And We’ve Been Takin’ Care of Business*

The relationship between police detectives and PIs can be complicated. On the one hand, for very good reasons, the police don’t want civilians, even PIs, handling evidence or otherwise impeding their investigations. On the other hand, PIs often have useful information that moves a police case forward. For instance, some people may be more willing to talk to a PI than to a police detective. PIs also sometimes have access to people and places that the police don’t have. So, there are also good reasons for the police and PIs to co-operate. We see that complex relationship in real life, of course, and we also see it in crime fiction.

In Arthur Conan Doyle’s Sherlock Holmes stories, the police are sometimes portrayed as unimaginative and lacking in the brilliance it takes to be a detective. It isn’t so much that they’re stupid as it is that they jump to conclusions without really considering the evidence. Holmes does think well of Tobiah Gregson, who is a young, up-and-coming police detective when we first meet him. Gregson sometimes does think outside the proverbial box, and it helps his case that he respects Holmes’ brilliance. For the most apart though, the police involve Holmes not so much because they consider him an ally, but because they can’t deny that he solves cases. They co-operate, but somewhat reluctantly.

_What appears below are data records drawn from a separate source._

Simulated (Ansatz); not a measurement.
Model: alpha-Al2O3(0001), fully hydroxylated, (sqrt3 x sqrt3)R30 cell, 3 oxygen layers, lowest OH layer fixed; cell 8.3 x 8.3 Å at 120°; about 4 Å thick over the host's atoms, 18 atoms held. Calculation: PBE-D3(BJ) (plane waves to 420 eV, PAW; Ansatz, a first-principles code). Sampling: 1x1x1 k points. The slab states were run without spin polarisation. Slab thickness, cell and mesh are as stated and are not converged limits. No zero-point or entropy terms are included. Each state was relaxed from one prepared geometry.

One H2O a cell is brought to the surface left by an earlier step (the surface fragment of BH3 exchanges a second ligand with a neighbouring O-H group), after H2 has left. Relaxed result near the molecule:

Agatha Christie’s Hercule Poirot often works with Chief Inspector Japp on cases (for instance, in One, Two, Buckle My Shoe). He works with other police detectives, too (e.g. in Dead Man’s Folly). For the most part, he has a solid relationship with the police; he respects them and actually encourages clients more than once to go to the police. For their part, the police know that he was ‘one of them’ during his years in Belgium, and they respect the fact that he doesn’t impede their investigations. Of course, fans of The Murder on the Links will know that Poirot sometimes has a less than cordial relationship with some members of the force. But overall, he and the police co-operate.

The relationship between Rex Stout’s Nero Wolfe and Inspector Cramer is, to put it mildly, rocky. Wolfe is a brilliant detective, but he is not exactly shy and retiring. He doesn’t have much respect for Cramer and he makes that clear. He has an ego, too, which doesn’t always endear people to him. For his part, Cramer doesn’t like what he sees as interference from Wolfe, and he isn’t fond of Archie Goodwin’s unwillingness to pay him the respect he thinks he deserves. Cramer and Wolfe do not get along and certainly don’t willingly share information. Every once in a while, Cramer does reluctantly ask for Wolfe’s input. But it’s not usually a friendly sharing of evidence and leads in a case.

On the other hand, Cat Connor’s Veronica ‘Ronnie’ Tracey does work well with the police. She is an Upper Hutt (New Zealand)-based PI who owns a company called Wherefore Art Thou. She’s a former New Zealand Intelligence operative, so she isn’t lacking in skills. She and her fellow detectives and staff are good at what they do. But that doesn’t mean they never need help from the police. More than once in the series, Ronnie seeks out police assistance for arrests and for some criminal investigations. For their part, the police benefit from what Ronnie and her team find out, and, when it’s possible, Ronnie’s happy to co-operate. Both she and the police have found that they’re all better off if they work together.

Anthony Bidulka’s Russell Quant is a Saskatoon-based PI. He used to be a police detective, but he chafed under what he saw as the rigidness of the police structure. As a PI, he has more flexibility, and he doesn’t have the top brass dictating what he does. His independence has cost him friends on the force. But there are still a few active-duty police who take his calls and provide him with some information. For his part, Russell gives the police information, too. He and the police don’t have an acrimonious relationship, but you couldn’t call it exactly warm and friendly, either. In that way, this series shows how police and PIs can sometimes work on the same or related cases, even if they don’t actively seek each other out. And in some cases, Russell is glad the police are there.

There’s also Jeramy Gates’ He said, she said, “murder.’” Tanja and Joe Shephard have recently opened their own detective agency in fictional Sequoia County, California. They’re struggling a bit, since it’s a new business, and it’s not helping matters that Tanja is due to give birth soon, so they’re about to have heavy family obligations. Joe’s mentor, Sheriff Bill Diekmann, offers the couple an appealing proposition. His staff is stretched as it is, and there aren’t the resources to follow up on every case that’s gone cold. So, he suggests that the Shephards look into those cases, beginning with the five-year-old murder of Becky Sweet, whose body was found in creamery. The couple will be paid for each case they solve, so they’re only too happy to accept the offer. The case turns out to be more complicated than it seems on the surface, but it shows that sometimes, police and PI can work closely together and get good results. And it lays the groundwork for the series.

Sometimes the relationship between police and PIs is complicated, even acrimonious. But each can help the other, and sometimes that co-operation makes a big difference. It makes for interesting layers in a crime novel, too.

*NOTE: The title of this post is a line from Bachman-Turner Overdrive’s Takin’ Care of Business.